Yes, they can - especially if you have nonuniform taper
progression. The rise / fall edge time asymmetry can
stack up (and is very loading-detail-sensitive; slow
edges are where you convert voltage noise (as can
be seen on your top trace) to time noise (jitter)).
I once had to redo a chip-scale clock tree (on a
40Kgate ASIC done by Spectre simulation and hand
layout of every steenkin' gate and upward) because
I encountered this kind of distortion, having used
buffer gates (noninverting) with 1X:3X inverters.
The internal node was fast and the external was
slow, and the difference really stacked up over the
tree depth. Noninverting stages do that while matched
inverting stages first-order cancel. You want to look
at the edge rate of each inverter stage and try to
keep them matched inclusive of the true net loading.
Now, you might also suffer from wafer processing
skew (N vs P drive strength and inverter net threshold).

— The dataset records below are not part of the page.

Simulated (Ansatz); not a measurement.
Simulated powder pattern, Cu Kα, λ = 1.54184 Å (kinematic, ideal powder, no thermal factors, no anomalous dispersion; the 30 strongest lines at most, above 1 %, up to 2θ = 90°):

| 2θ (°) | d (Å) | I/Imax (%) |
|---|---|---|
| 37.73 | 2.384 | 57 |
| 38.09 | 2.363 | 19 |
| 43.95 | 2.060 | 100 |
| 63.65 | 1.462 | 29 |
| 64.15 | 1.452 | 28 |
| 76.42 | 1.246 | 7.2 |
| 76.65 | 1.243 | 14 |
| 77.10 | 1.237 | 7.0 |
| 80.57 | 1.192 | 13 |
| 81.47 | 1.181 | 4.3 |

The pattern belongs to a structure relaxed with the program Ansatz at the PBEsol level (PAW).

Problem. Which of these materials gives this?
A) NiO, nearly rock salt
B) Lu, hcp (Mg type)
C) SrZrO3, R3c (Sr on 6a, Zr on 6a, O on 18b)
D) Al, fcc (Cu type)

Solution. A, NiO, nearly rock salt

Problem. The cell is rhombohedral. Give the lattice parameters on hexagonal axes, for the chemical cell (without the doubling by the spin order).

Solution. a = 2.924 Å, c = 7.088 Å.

Expect the lvt devices to vary more widely than regular
(lighter implants are more sensitive to gate ox / channel
surface qualities, random dopant fluctuation, etc. in VT
and drive strength).
That's something you could explore in Spectre. But I'd
explore it using an analog_extracted netlist of high
(relative to final layout) parasitics fidelity, schematic
based simulation is likely to miss the mark.